Detaille Island, Crystal Sound

After making steady progress north through the night along the western reaches of Adelaide Island the National Geographic Endeavour found herself in the southern reaches of Crystal Sound just north of Detaille Island. The winds were moderate and the sky overcast. Detaille is a small island but she harbors one of the most historically significant outposts in the Antarctic Peninsula region, a British Antarctic Survey (BAS) base erected in the 1950s, and built for scientific investigation and cartographic mapping.

We Zodiac cruised ashore through some wind-driven chop, negotiating a contingent of sizeable and threatening icebergs surrounding Detaille Island's low points where our landing was to take place, and stepped ashore on to some late-season hard snow. From here it was a short hike to hut. The island boasts little walking terrain, and the hut, though roomy for a contingent of yesteryear's researches and explorers, could hardly handle a full compliment of our vessel's guests. The overflow was taken on a Zodiac cruise to view icebergs and local wildlife.

The old relic of a base held a treasure trove of historic items to peruse. The base was itself a time capsule. Canned foods, climbing and ski gear, old periodicals and books, cookware, and most interestingly notes and documents from former research and exploration - to name a few, kept from the ravages of time and decay by the extreme cold, gave us a lens through which to view a piece of the Crystal Desert's human history. Outside crabeater seals were generously sprinkled among some of the ice floes, while numerous Weddell seals lounged contentedly on the rocky shores. Some of the icebergs were impressive and as varied as snowflakes in shape and form. Virtually all possessed those most remarkable of icy features - bolts of electric blue in their cracks and corners, the result of evolution from snow to ice and finally to icebergs calved from their parent glaciers after a lifetime as subjects to the forces of time, pressure, and gravity.

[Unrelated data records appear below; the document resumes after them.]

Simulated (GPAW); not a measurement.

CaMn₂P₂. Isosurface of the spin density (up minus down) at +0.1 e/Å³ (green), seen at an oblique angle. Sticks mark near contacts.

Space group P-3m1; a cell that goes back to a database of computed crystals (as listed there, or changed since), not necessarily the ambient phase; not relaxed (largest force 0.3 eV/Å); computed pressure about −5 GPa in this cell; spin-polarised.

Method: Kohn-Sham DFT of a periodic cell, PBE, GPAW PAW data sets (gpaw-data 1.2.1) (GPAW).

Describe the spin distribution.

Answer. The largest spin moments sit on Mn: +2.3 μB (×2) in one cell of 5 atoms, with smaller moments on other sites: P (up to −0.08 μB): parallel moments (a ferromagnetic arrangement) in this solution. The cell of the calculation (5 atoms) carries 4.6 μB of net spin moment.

After weighing anchor the National Geographic Endeavour made way on a southerly course into the northern reaches of Hanusse Bay. Our mission here was to cruise along the edge of the pack in search of wildlife. A lightening of the sky, caused by the reflection of light from the sea ice, let us know the pack was just ahead. Unlike our encounter with the pack in Hanusse Bay, the pack ice here was unconsolidated. Broken fragments of brash ice, large and small pancakes, slushy snow and ice on the sea's surface, provided a matrix that loosely held a generous array of differently-sized icebergs. The sky was dense with moisture; a light snow began to fall. Snow petrels wheeled around our vessel in semi-profusion. One large pancake even held a reposing contingent of some 20+ of these angles of the Antarctic. A few skuas, hardy as burl and tough as prizefighters sat unconcerned on the ice floes, and broke the stark whiteness of the scene with their dark, barrel-chested bodies. Before long the ship's clock let us know that the National Geographic Endeavour was due to head north once again through the snow and into a shroud of cold, dark southern sky.